Wednesday, November 28, 2018

Meanwhile, in chess ...

Time now for another exciting update from the world chess championships, where reigning world champion and LeBron James of chess Magnus Carlsen and mega-talented American challenger Fabiano Caruana are locked in an epic struggle of knights, pawns and castle-looking things (aka, rooks.)

So what has happened since the last time we checked in?

Same as last time: Not a damn thing!

Carlsen and Caruana have completed the 12-game match, and nothing has been settled. In fact, no one has yet won a single game of the 12. Every one has ended in a draw. This includes the last game, when it looked like Carlsen had Caruana on the ropes but refused to press his advantage, opting instead to offer the all-but-beaten Caruana another draw.

Not being a dummy, Caruana eagerly accepted.

According to people who know way more about chess than the Blob, this was extremely wuss-like behavior for a reigning champion. In fact many of the people who know way more about chess than the Blob all but called Carlsen a big fat chicken. Apparently it was like the LeBron James of chess imitating the real LeBron James and giving up the basketball with the game on the line.

(This is not exactly what LeBron James ever did, mind you. What he did was find the open man, which is what you're supposed to do when you're double- and sometimes triple-teamed. But you can't educate everyone about basketball overnight.)
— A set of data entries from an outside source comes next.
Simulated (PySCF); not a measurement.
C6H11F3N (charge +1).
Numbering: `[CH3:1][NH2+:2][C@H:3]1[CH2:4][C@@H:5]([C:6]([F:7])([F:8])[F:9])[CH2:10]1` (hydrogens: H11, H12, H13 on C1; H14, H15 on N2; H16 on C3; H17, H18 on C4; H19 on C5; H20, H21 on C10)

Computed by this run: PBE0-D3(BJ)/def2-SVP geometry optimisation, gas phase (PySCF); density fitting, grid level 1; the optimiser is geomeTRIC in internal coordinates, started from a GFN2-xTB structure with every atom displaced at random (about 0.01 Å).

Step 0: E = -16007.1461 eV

Anyway ... so now it goes to a tiebreaker. The Blob has no idea what a tiebreaker in chess entails. You play only with the castle-looking things and knights? Speed checkers? Each player gets 10 moves and then you A) declare it a tie, in which Carlsen retains his title, or B) settle it with a rousing game of Stratego?

Beats me. All I know is, I'd have a huge advantage if they went the Stratego route.

Carlsen always hides his flag in the same place, you see. Always.